On the Board’s Solo Fest returns after a successful first iteration in 2018. This time curated by artistic director Rachel Cook and esteemed choreographer Dani Tirrell and revamped to include free, site-responsive works throughout the building in conjunction with a festival-style performance in the proscenium. The goal being to “encourage and empower a group of women and POC artists,” each night had a different lineup of local performers activating the building with site specific solos prior to each mainstage performance, which featured Jade Solomon Curtis, Allie Hankins, jumatatu m. poe, Adrienne Truscott, and Mariana Valencia.

Photo credit Sophia Rodriguez.

On the Boards characterizes solo dance as a “thrilling opportunity” to create as a “form of personal expression and rebellion.” jumatatu m. poe did just that with SALT, a self-described “lil’ cousin”’ to their 2014 solo Android Tears, and a work that was curious, humorous, and rebellious all in one. Audience members arrived throughout the duration of the  fifteen-minute prelude in which poe – otherwise unclothed aside from a pair of black contact lenses – slowly wrapped plastic wrap around their waist, sat into one hip and then the other, and walked throughout the stage to pop-soul music set over metronomic ticking rhythms. By the time a six-inch thick roll of plastic had been fully repurposed into a translucent mini-pencil skirt, Poe’s expression of complete neutrality intact, the lights dimmed on their audience. Poe’s beautifully articulate pelvic isolations, footwork, repetition, and presentational gestures throughout, appeared to mix their training in contemporary African dance and dance theater with vogue. They shook their hips side to side on straight legs – mouth agape – traveling in a lateral step touch patterns across the downstage line, tiptoed towards downstage as if on a catwalk, and spoke garbled sentences with nouns and pronouns deliberately disordered. The repetition of lateral/frontal spatial patterns and words, as well as a cryptic yet simultaneously mesmerizing performance, made Poe’s SALT an absorbing way to begin the show. 

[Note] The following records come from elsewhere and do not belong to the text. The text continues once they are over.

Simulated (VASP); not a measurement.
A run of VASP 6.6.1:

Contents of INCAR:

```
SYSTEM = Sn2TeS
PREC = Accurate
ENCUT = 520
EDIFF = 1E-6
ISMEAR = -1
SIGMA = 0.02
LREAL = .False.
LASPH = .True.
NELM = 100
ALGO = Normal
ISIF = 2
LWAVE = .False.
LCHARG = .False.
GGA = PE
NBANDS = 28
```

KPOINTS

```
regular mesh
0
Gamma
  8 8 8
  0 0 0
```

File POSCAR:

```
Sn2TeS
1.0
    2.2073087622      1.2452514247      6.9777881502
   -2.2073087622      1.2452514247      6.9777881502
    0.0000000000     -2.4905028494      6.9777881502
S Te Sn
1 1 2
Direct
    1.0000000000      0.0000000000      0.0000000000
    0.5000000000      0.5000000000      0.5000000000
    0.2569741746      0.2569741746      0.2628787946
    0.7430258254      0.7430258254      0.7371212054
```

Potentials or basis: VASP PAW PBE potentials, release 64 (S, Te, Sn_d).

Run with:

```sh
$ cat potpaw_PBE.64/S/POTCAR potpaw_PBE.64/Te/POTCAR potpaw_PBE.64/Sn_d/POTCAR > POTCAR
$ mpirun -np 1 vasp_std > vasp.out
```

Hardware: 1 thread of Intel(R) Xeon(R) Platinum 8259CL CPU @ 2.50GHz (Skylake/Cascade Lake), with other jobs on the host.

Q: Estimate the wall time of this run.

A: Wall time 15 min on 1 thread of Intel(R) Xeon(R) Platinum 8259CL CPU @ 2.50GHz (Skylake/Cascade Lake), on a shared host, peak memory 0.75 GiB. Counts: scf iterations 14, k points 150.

Photo courtesy of the Lumbar Room.

Allie Hankins’ Part 1: GHOSTING – the first part of a five-part performance series – used visual art, song, speach, storytelling, astrology, movement, humor, and audience participation to explore the impermanence of individual evolution. Composed in a multi-part format, Hankins addressed her audience directly at times, telling personal anecdotes about California summers during wildfire season, and pondering the ghosts of her past selves. Use of tape players on stage with pre-recordings of her own voice and live repetition of the line “bury them and design their headstones” made for an eerie effect in satisfying juxtaposition to Hankins’ likeability as a comedian and her musical renditions of female new wave/post-punk artists such as Yoko Ono. Thoughtful, visually stimulating, and transitionally seamless, Hankins’ Part 1: GHOSTING asked her to address the ghosts in all of us.

Photo credit Daniel Barnes.

Seattle artist Jade Solomon Curtis has been making waves both nationally and internationally with her work Black Like Me: An Exploration of the Word Nigger. Her solo Keeper of Sadness (a work in progress), performed at Solo Fest, is sure to do the same. Using a backdrop video recounting the Black experience in Mississippi and set against the distinguished voice of prolific American lyric soprano, Barbara Hendricks, Keeper of Sadness was both a profound look into generational trauma of Black women, and a technical feat of notable proportion… performed almost entirely in a square spotlight on an otherwise dark stage. Curtis transitioned through images from slow-motion defensive poses to quicker offensive posturing and back – close-fisted, contorted, concave through the core and chest, pained, yet simultaneously powerful. The occasional extension of a leg, technically achieved in all of its height and energy, made for moments of breathless escape from the otherwise contracted, hunched-over movement vocabulary of the piece—an ode to longing, defiance, and possibility. “[Keeper of Sadness],”  Curtis writes, “aims to give voice to the pain that lays dormant in the bellies of so many Black Women ignored throughout history – often self-suffocated as a means of survival…”  It was also powerful, athletic, profound, and deeply relevant. 

Photo by Maria Baranova.

Mariana Valencia and Adrienne Truscott closed out the show with reflection and humor. In SOLO B, Valencia explored concepts of home, sculpture, and fragmentation in an overarching ode to postures of Pre-Columbian jade figures. She described time spent sleeping in a cave alongside Romani people, learning to honor the body as home, and delving into the “sensitive and fantastical” alternate reality of Starbaby, the imaginary subject of another work. Engaging in their own right, Valencia’s stories were woven haphazardly amongst each other and transitioned abruptly into an extended, post-modern movement solo inspired by the shapes women of color have embodied in jade throughout time.

Photo courtesy of the artist.

Adrienne Truscott went out with a bang. An absurdist mashup of feminist standup, memoir, and multi-media storytelling, EXCERPT FROM THIS was a giant emblematic question mark… but what really is this? Truscott describes THIS in her program note as being “a dance about a dance without any dance”… which is precisely what it was and just as funny as it sounds. From costume changes to snack interludes, ladder-climbing, and good bad jokes, Truscott’s work was something… else. “Sometimes,” she pondered, wandering about the stage, halfway through a sandwich. “Performances are so good they feel like real life.” THIS was one of those.